8-K/A Care YBE Rule 3-14 Disclosure


UNITED STATES
SECURITIES AND EXCHANGE COMMISSION

Washington, D.C. 20549


FORM 8-K/A


CURRENT REPORT PURSUANT
TO SECTION 13 OR 15(d) OF THE
SECURITIES EXCHANGE ACT OF 1934


Date of Report (Date of earliest event reported): September 3, 2013 (July 1, 2013)


National Health Investors, Inc.
(Exact name of Registrant as specified in its charter)

Maryland
(State or other jurisdiction of incorporation or organization)

001-10822
 
62-1470956
(Commission File No.)
 
(I.R.S. Employer
 
 
Identification No.)

222 Robert Rose Drive
Murfreesboro, Tennessee 37129
(Address of principal executive offices)

(615) 890-9100
(Registrant's telephone number, including area code)

Not Applicable
(Former name or former address, if changed since last report)






Item 2.01 Completion of Acquisition or Disposition of Assets

This Current Report on Form 8-K/A (the “Amendment”) amends and supplements the Current Report on Form 8-K filed by National Health Investors, Inc. (“NHI”) on July 1, 2013, in which NHI reported the completion of the acquisition of 100% of the membership interests of Care YBE Subsidiary LLC ("Care YBE"). This Amendment is being filed to include the historical financial statements and pro forma financial information described in Item 9.01 below which are included herein.

On June 28, 2013, NHI's consolidated subsidiary, NHI-Bickford RE, LLC, purchased 100% of the membership interests of Care YBE which owns 14 assisted living and memory care communities (the "Care YBE Properties") that were managed by Bickford. The facilities are located in Illinois, Indiana, Iowa and Nebraska. These membership interests were acquired from Care Investment Trust Inc. for consideration having a fair value of $124,549,000. These 14 facilities have been leased to an operating company, Bickford Master I, LLC, in which we retain an 85% ownership interest but do not control. The initial lease term is 5 years at an aggregate annual lease amount of $9,750,000 plus 3% annual escalators.

In accordance with Rule 3-14 of Regulation S-X of the Securities and Exchange Commission, NHI is providing historical statements of revenues and certain direct operating expenses for the rental of the Care YBE Properties. The historical statements of revenues and certain direct operating expenses are not necessarily representative of the entire results of the properties for the periods presented as certain expenses described in the notes thereto have been excluded, and may not be indicative of future operations.

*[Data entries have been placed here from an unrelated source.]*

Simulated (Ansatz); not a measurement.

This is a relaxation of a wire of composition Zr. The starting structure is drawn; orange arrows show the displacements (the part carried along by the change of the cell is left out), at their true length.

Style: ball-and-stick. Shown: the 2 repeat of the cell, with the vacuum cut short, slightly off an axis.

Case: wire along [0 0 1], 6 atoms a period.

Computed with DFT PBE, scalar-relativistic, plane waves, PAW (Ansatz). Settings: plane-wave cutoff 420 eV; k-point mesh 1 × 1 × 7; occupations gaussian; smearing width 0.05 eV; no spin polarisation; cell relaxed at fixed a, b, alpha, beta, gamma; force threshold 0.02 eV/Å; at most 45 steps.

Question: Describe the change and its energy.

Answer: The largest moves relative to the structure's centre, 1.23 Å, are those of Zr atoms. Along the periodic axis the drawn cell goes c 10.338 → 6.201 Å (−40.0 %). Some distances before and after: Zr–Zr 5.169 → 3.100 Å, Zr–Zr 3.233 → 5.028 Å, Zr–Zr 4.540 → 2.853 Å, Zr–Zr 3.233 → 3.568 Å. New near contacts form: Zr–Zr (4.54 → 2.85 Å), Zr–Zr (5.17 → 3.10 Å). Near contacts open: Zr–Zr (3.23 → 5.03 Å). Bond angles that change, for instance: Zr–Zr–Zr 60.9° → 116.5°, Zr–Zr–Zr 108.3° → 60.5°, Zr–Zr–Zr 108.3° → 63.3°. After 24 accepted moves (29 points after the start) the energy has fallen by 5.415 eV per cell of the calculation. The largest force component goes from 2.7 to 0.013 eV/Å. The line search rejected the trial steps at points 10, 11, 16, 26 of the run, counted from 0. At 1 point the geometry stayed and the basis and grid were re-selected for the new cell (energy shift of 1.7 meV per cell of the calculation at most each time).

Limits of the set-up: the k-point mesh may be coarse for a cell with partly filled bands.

Item 9.01 Financial Statements and Exhibits

(a)
Financial Statements of Business Acquired

(1)
NHI-Bickford RE, LLC, acquired 100% of the membership interests of Care YBE from an unrelated third party. NHI is not aware, after reasonable inquiry, of any material factors related to operations of the Care YBE Properties, other than as disclosed herein, that would cause the reported historical financial information not to be necessarily indicative of future operating results. Material factors considered by NHI relating to the ownership of the properties in assessing the acquisition of the Care YBE Properties are described elsewhere in this Current Report on Form 8-K/A.

(i)
Independent Auditor's Report.

(ii)
Historical Statements of Revenues and Certain Direct Operating Expenses for the Year Ended December 31, 2012 and the Six Months Ended June 30, 2013 and 2012.

(iii)
Notes to Historical Statements of Revenues and Certain Direct Operating Expenses.

(b)
Pro Forma Financial Information

(1)
Introduction to Unaudited Pro Forma Condensed Consolidated Statements of Income of NHI.

(2)
Unaudited Pro Forma Condensed Consolidated Statements of Income of NHI for the six months ended June 30, 2013 and the year ended December 31, 2012.

(d)
Exhibits

23.1
Consent of Independent Registered Public Accounting Firm






(a)
Financial Statements of Business Acquired





















Care YBE Subsidiary LLC
Historical Statements of Revenues and Certain
Direct Operating Expenses

For the Year Ended December 31, 2012 and
the Six Months Ended June 30, 2013 and 2012 (unaudited)











INDEPENDENT AUDITOR'S REPORT


Board of Directors and Stockholders
National Health Investors, Inc.
Murfreesboro, Tennessee

We have audited the accompanying Historical Statement of Revenues and Certain Direct Operating Expenses of Care YBE Subsidiary LLC and the related notes ("Historical Statement"), for the year ended December 31, 2012.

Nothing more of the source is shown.